Disclaimer: I have no idea what is the state of the art in the environmental map sampling. In fact, I have very little knowledge about this topic. So this will not be complete answer but I will formulate the problem mathematically and analyze it. I do this mainly for myself, so I make it clear for my self but I hope that OP and others will find it useful.

$$
\newcommand{\w}{\omega}
$$

We want to calculate direct illumination at a point i.e. we want to know the value of the integral
$$
I =\int_{S^2} f(\omega_i,\omega_o,n) \, L(\omega_i) \,(\omega_i\cdot n)^+ d\omega_i
$$
where $f(\omega_i,\omega_o,n)$ is BSDF function(I explicitly state dependance on the normal which will be useful later), $L(\omega_i)$ is radiance of environmental map and $(\omega_i \cdot n)^+$ is the cosine term together with the visibility(that what the $+$ is for) i.e. $(\omega_i \cdot n)^+=0$ if $(\omega_i \cdot n)<0$

We estimate this integral by generating $N$ samples $\omega_i^1,\dots,\omega_i^N$ with the respect to the probability density function $p(\omega_i)$, the estimator is
$$
I \approx \frac1N \sum_{k=1}^N \frac{f(\omega_i^k,\omega_o,n) \, L(\omega_i^k) \,(\omega_i^k\cdot n)^+ }{p(\omega_i^k)}
$$

The question is: How do we choose the pdf $p$ such that we are able to generate the samples in acceptable time and the variance of the above estimator is reasonably small.

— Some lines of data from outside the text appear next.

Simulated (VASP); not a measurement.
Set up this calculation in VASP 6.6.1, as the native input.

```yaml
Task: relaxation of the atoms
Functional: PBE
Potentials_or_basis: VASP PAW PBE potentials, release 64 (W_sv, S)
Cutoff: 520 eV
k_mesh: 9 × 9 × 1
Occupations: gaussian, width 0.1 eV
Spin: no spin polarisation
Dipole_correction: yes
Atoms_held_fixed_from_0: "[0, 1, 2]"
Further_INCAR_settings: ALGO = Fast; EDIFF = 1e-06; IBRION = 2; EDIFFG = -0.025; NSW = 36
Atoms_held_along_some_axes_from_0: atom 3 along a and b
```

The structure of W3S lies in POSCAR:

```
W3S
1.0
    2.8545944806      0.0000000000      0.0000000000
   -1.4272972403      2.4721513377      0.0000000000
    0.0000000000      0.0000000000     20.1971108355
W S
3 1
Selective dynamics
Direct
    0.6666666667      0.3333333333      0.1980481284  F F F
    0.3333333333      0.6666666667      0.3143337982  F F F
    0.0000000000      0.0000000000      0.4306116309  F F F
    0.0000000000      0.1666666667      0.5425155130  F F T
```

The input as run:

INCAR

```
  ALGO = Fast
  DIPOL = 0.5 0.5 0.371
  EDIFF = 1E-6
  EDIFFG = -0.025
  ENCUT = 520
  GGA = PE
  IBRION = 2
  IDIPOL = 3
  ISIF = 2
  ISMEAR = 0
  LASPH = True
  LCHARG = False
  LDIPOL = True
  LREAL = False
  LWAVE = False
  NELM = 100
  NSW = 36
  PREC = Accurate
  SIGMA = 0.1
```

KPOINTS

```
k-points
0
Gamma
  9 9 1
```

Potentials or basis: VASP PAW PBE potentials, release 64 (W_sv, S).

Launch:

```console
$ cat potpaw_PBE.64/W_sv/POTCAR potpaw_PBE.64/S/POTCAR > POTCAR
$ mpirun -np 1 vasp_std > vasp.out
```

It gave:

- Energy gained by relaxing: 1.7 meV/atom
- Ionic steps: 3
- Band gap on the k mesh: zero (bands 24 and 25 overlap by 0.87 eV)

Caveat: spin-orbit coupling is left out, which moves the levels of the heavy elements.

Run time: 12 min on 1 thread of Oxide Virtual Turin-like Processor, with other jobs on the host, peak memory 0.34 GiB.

~~Best~~ method Pick $p$ proportional to the integrand
$$
p(\omega_i) \sim f(\omega_i,\omega_o,n) \, L(\omega_i) \,(\omega_i\cdot n)^+
$$
But most of the times it is very expensive to generate a sample according to this pdf, so it is not useful in practice.

Methods suggested by OP:

**Method one**: Choose $p$ proportional to the cosine term
$$
p(\omega_i) \sim (\omega_i\cdot n)^+
$$
**Method two**: Choose $p$ proportional to the EM
$$
p(\omega_i) \sim L(\omega_i)
$$

Based on the names of mentioned papers I can partially guess what they do(unfortunately I do not have the time and energy to read them right now). But before discussing what they most probably do, let's talk about power series a little bit :D

If we have a function of one real variable e.g. $f(x)$. Then if it is well behaved then it can be expanded into a power series
$$
f(x) = \sum_{k=0}^\infty a_k x^k
$$
Where $a_k$ are constants. This can be used to approximate $f$ by truncating the sum at some step $n$
$$
f(x) \approx \sum_{k=0}^n a_k x^k
$$
If $n$ is sufficiently high then the error is really small.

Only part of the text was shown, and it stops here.